TRACE final conference in Vienna: achievements and challenges in the AI, law enforcement, and anti-money laundering fields

The TRACE final conference marks the end of a three-year research project, dedicated to creating an AI tool to support law enforcement and financial intelligence units engaged in the fight against money laundering. Partners and guest speakers from across the worlds of research, policing, policy and security gathered in Vienna for two days of debate on the opportunities of technology and international cooperation for seizing illegal assets and prosecuting offenders. The diversity of guests and perspectives gathered for the event was striking, and their input was invaluable.  

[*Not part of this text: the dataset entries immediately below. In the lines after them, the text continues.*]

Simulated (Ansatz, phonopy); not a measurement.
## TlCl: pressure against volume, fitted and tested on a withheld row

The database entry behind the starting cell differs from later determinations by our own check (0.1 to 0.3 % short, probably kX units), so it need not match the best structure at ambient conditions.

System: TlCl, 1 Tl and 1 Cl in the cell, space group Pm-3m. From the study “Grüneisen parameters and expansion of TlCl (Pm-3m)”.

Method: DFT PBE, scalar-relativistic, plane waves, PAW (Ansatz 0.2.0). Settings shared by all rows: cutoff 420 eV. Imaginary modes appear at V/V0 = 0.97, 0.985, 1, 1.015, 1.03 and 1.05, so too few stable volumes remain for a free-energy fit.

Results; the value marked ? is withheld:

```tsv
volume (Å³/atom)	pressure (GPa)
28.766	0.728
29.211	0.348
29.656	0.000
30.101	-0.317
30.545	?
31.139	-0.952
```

The first keynote came courtesy of Anthony Cook, from the USA’s Internal Revenue Service Criminal Investigation division and Andrew Lonas from the US Embassy in London. They stated that all complex financial crime is international nowadays, thus formal and informal cooperation across borders is imperative. As experienced ‘tax police’, Anthony and Andrew discussed definitions of tax havens that involve jurisdictional vulnerabilities such as weak enforcement, inadequate laws, or weak mechanisms for asset recovery; dimensions which contribute to the prospect of a territory qualifying as a tax haven. Resources are limited, and organisations like the IRS are seeking to leverage public awareness as well as technology to try and boost asset recovery. An escalation in seizures even from 1% to 2% of these illicit funds would be revolutionary, amidst challenges such as the increased centrality of cryptocurrencies. Citing the first batch of TRACE policy briefs, Anthony noted that the IRS has made significant steps with international partnerships and the use of new technologies (including AI and Blockchain tools) to evaluate evidence and assess suspicious transaction reports and geographic risk. A new wave of IRS funding from the American Inflation Reduction Act, which was revised to allot some 58 billion additional dollars, is set to enable new advances in the next few years. Anthony and Andrew pointed out that only the IRS proved capable of catching infamous gangster Al Capone, while (tongue-in-cheek) acknowledging his negligence in limiting his financial operations to one jurisdiction. 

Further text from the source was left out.